While the invention may be susceptible to embodiment in different forms, there are described in detail herein below, specific embodiments of the present invention, with the understanding that the present disclosure is to be considered an exemplification of the principles of the invention, and is not intended to limit the invention to that as illustrated and described herein.

Benzimidazole-substituted polybenizimidazoles, application of which is proposed in this invention, can be represented by various structures, such as poly-2,2′-[dibenzimidazole-2-yl-benzene]bibenzimidazole of formula (2), poly-2,2′-[dibenzimidazole-2-yl-diphenyloxide]bibenzimidazole of formula (3), poly-2,2′-[dibenzimidazole -2-yl-diphenyloxid]-oxy-bibenzimidazole of formula (4), which are prepared according to the following schemes of synthesis:

Table 1 below shows comparative assessment of the phosphoric acid absorption level, which indicates that polymers with the above branched structure, according to formulas (2)-(4), much more intensively absorb the acid versus linear polymers according to formula (1).

TABLE 1
Absorption of phosphoric acid by substituted polybenzimidazoles
of various structures at doping with 50% H3PO4
	Concentration of H3PO4	Mole of H3PO4/
Polymer	in membrane, %	mole of CUP
1	23	1.5
2	24	2.7
3	28	4.3
4	30	5.1

Table 2 below illustrates an increase in proton conductivity of the proposed polymers with branched structure, according to formulas (2)-(4), versus linear polymers according to formula (1).

TABLE 2
Proton conductivity of membranes based on substituted
polybenzimidazoles of various structures
		Proton
	Mole of H3PO4/	conductivity, S/cm
Polymer	mole of CUP	(20° C.)
1	1.,5	4.8 × 10−3
2	2.7	5.9 × 10−3
3	4.3	8.6 × 10−3
4	5.1	9.0 × 10−3

The preferred embodiments of the inventive method for producing proton-conductive membranes are disclosed herein below through the following specific examples.

EXAMPLE 1

Synthesis of oxy-bis-benzoylenbenzimidazole

Oxy-bis-benzoylenbenzimidazole is produced according to the following reaction:

6.96 g of o-phenylenediamine are dissolved in 25 ml of nitrobenzene and suspension of 10 g of oxyi-diphthalic anhydride in nitrobenzene is poured to the solution obtained. The reaction mass is agitated under room temperature during 2 hours and then refluxed with water separation for 7 hours. The solution obtained is kept over night; then resulting sediment is filtered, washed on filter with nitrobenzene two times and with ether 2 times, and then dried to constant mass at 80° C. and 0.1 mm Hg. Yield of the target product is −7.9 g (54% of theoretically possible).

EXAMPLE 2

Synthesis of bis-benzoylenbenzimidazole

Bis-benzoylenbenzimidazole is prepared by the procedure similar to Example 1, from 10 g of pyromellitic anhydride and 9.9 g of o- phenylenediamine producing 10 g of the target product (60% of theoretically possible).

EXAMPLE 3

Preparing the Polymer According to Formula (2)

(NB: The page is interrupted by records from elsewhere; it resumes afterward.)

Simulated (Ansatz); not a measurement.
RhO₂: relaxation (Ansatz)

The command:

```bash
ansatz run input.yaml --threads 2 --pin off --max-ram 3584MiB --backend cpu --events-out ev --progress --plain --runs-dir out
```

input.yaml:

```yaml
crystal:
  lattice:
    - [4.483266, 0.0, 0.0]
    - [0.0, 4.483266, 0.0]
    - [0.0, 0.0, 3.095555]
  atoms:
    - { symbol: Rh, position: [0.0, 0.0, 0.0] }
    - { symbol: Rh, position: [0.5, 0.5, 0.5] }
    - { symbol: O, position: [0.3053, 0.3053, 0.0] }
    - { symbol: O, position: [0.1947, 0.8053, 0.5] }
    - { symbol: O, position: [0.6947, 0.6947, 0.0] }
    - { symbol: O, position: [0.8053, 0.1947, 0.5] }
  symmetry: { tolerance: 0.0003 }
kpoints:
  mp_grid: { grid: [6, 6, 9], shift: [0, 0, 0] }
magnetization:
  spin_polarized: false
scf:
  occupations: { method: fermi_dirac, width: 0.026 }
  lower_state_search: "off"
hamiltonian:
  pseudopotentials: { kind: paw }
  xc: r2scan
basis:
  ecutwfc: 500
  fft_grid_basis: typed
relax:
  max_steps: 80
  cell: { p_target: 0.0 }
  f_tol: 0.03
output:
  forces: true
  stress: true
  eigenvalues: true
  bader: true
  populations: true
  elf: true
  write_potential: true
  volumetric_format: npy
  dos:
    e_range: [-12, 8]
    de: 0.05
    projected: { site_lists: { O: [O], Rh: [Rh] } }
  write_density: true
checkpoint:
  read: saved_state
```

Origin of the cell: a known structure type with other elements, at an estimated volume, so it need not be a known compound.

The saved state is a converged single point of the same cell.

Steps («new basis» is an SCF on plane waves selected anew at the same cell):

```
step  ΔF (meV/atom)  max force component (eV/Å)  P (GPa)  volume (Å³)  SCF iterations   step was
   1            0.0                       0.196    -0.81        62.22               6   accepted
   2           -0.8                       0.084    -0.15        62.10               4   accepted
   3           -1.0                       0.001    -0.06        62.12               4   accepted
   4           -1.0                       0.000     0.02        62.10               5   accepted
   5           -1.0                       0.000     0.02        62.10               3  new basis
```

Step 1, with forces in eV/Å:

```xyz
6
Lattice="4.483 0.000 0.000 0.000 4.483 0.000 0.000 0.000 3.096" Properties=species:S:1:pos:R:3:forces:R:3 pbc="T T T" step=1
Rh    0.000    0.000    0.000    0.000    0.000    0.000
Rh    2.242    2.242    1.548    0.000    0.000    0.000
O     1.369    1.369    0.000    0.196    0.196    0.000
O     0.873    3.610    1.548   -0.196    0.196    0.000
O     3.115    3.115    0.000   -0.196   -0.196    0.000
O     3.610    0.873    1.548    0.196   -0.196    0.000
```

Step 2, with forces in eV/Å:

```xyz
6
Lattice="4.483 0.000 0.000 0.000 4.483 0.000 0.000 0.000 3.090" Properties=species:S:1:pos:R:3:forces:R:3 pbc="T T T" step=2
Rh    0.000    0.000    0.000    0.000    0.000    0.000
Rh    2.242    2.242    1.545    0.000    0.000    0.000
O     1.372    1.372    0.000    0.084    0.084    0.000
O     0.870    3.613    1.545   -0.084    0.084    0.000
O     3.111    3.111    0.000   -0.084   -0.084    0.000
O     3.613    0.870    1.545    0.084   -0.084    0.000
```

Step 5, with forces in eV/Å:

Charges of bis-benzoylenbenzimidazole (3 g), 3,3′- diaminobenzidine (1.7734 g) and 85% polyphosphoric acid (60 g) are placed into a two-neck flask with agitator. The flask is purged with argon for 30 minutes, then the temperature of the reaction mass is increased up to 200° C., and the reaction is carried out in a flow of argon during 10 hours. The hot reaction mass is poured into water, the polymer obtained is washed with water and kept in aqueous ammonia (pH=10) during 5 hours to neutralize the residual phosphoric acid. The neutralized polymer is washed with water and dried at 200° C. to a constant mass with production of 4.3 g of polymer (96% of theoretically possible).

EXAMPLE 4

Preparing the Polymer According to Formula (3)

Synthesis of the polymer of formula (3) is carried out according to the procedure of Example 3 from oxy-bis-benzoylenbenzimidazole (2 g) and 3,3′-diaminobenzidine (0.9427 g).

2.7 g of polymer are produced (97% of theoretically possible).

EXAMPLE 5

Preparing the Polymer According to Formula (4)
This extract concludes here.